Friday, August 20, 2010
Sometime in his 6th year, my father Giovanni came from Sicily to America. Over the sea, in a ship, accompanied by his mother (my Grandmother Stefanina), and his grandmother, (my Great Grandmother Virginina) they entered a foreign land through Ellis Island. Six years earlier, in 1923, his father (my Grandfather Mario, who we grew up calling Daddy Mario) preceeded his wife and infant son, immigrating to America and settled in Chicago. When Daddy Mario left Palermo, he was by trade a barber. The story goes to make extra money, he began cutting hair for his neighbors, including the women, in the one room "apartment" he'd rented in a small suburb outside the city of Chicago. After a variety of odd immigrant jobs, he took a big risk and opened a barber shop. Mind you, this was a rather risky venture for a young man who barely spoke any English and had few contacts in a country and a culture he was struggling to know. But the women were the ones who came for haircuts. They loved Mario, who was a dashing young man, who coiffed and permed and doted on them. By the late 1920's he had saved up enough money to send for his family. Can you imagine spending six years away from your wife and only child? Once again the family was together and Mario's business now thrived as Mario's Beauty Shop. My father, of course grew up, met and married my mother and in the 1940's they moved to southern California to settle and raise their family. Los Angeles was a long way from Chicago, and I don't remember exactly how old I was, probably around 4, when I first met Daddy Mario and Grandma Stefanina, but I grew up hearing the stories of Mario's Shop and all the women who were "in love" with Mario.

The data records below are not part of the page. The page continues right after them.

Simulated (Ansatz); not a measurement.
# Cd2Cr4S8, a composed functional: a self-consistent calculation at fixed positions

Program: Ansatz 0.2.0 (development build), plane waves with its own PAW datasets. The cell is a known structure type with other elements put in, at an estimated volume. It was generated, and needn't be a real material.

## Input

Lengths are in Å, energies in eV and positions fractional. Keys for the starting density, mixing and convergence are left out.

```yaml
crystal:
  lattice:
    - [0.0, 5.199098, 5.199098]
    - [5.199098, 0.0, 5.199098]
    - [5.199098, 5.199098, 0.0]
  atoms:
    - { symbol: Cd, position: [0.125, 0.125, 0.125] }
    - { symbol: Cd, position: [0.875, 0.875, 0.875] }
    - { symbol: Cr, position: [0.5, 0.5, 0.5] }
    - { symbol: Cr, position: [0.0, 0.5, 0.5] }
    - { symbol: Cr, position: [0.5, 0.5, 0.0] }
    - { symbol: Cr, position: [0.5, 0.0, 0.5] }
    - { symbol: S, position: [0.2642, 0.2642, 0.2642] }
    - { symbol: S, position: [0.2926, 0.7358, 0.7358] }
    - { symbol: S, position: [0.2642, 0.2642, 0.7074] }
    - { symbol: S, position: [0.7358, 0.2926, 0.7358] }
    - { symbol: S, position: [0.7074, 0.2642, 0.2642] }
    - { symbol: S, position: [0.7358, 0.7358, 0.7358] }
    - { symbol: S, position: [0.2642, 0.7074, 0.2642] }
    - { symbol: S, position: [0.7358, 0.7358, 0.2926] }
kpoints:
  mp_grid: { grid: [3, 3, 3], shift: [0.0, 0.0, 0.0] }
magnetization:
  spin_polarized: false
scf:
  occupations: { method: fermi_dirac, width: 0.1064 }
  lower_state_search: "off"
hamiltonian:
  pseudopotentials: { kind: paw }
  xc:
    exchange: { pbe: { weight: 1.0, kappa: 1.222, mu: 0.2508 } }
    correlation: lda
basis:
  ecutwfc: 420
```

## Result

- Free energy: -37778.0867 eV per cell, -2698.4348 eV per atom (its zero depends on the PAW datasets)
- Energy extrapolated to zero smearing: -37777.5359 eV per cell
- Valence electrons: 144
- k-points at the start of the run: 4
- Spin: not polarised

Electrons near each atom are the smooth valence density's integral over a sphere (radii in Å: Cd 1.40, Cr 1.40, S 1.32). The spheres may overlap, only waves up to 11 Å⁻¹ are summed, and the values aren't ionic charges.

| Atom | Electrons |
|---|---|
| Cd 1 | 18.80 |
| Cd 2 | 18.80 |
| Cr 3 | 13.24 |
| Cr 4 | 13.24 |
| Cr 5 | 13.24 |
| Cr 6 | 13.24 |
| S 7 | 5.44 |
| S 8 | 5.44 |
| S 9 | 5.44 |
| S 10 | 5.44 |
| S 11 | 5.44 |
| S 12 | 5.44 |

In 1962 when I was 10, Grandma Stefanina came by train to visit us in California. It had been many, many years since my father had been back to Chicago, and he decided he would drive Grandma back. I was the youngest of the four Lupo children and the "chosen one" to accompany Dad and Grandma to Chicago. We loaded up the Cadillac and hit the road, back then it was along the infamous Route 66. But the trip could not begin until Grandma had her hair done for the road trip. I remember her putting on her hair net each night as we settled into our hotel room so her hair would look the same in the morning. When we arrived in Oklahoma to visit cousins, the first thing we did was get her to a salon. There, her hair was washed and once again coiffed, and that was how it stayed for the remainder of the trip.
Finally, on a day of thunderstorms and humidity like I had never experienced, we arrived in Chicago. The house on North Nordica Ave was filled with VERY nice things, artwork, glassware, vases, a piano, a large television set, even jewelry and watches, and many other items. It turned out that many of these luxeries were gifts from Daddy Mario's wealthy clients. On my third day in Chicago, Daddy Mario took me to the beauty shop with him, and Oh My God, that was an eye opener. These beautifully cut, dyed and permed women pranced in and out of that salon all day long. I lost track of the number of hugs and kisses, flirtations and gifts that Daddy Mario received throughout the few days I got to spend there with him. I never smelled so much hair spray, perm solution and perfume again in my life!
Daddy Mario outlived Grandma and even outlived his own son, my father. He continued making women beautiful until he was well into his 80's, when he finally sold Mario's to a young gay couple. Many of the women who were his customers in the early years, remained his customers until the day he retired. I'd guess that many of them, even still had the same hair style. When he died at 93, my mother attended his funeral in Chicago. Much to my dismay, I was not able to attend. The end to this story is best conveyed by the number of beautifully cut, dyed and permed women in their 80's that were in attendance at Mario's funeral, most of them in tears throughout. Daddy Mario's wisdom of how to make beauty for who knows how many women in all those years is beyond my comprehension. What I know is that, whatever it was, he had the spirit.
And then there was the time...when he came to visit in California...I was about 7 years old with beautiful long wavy hair, that he CUT...SHORT, when my parents were at work, yikes, he ought not have done that!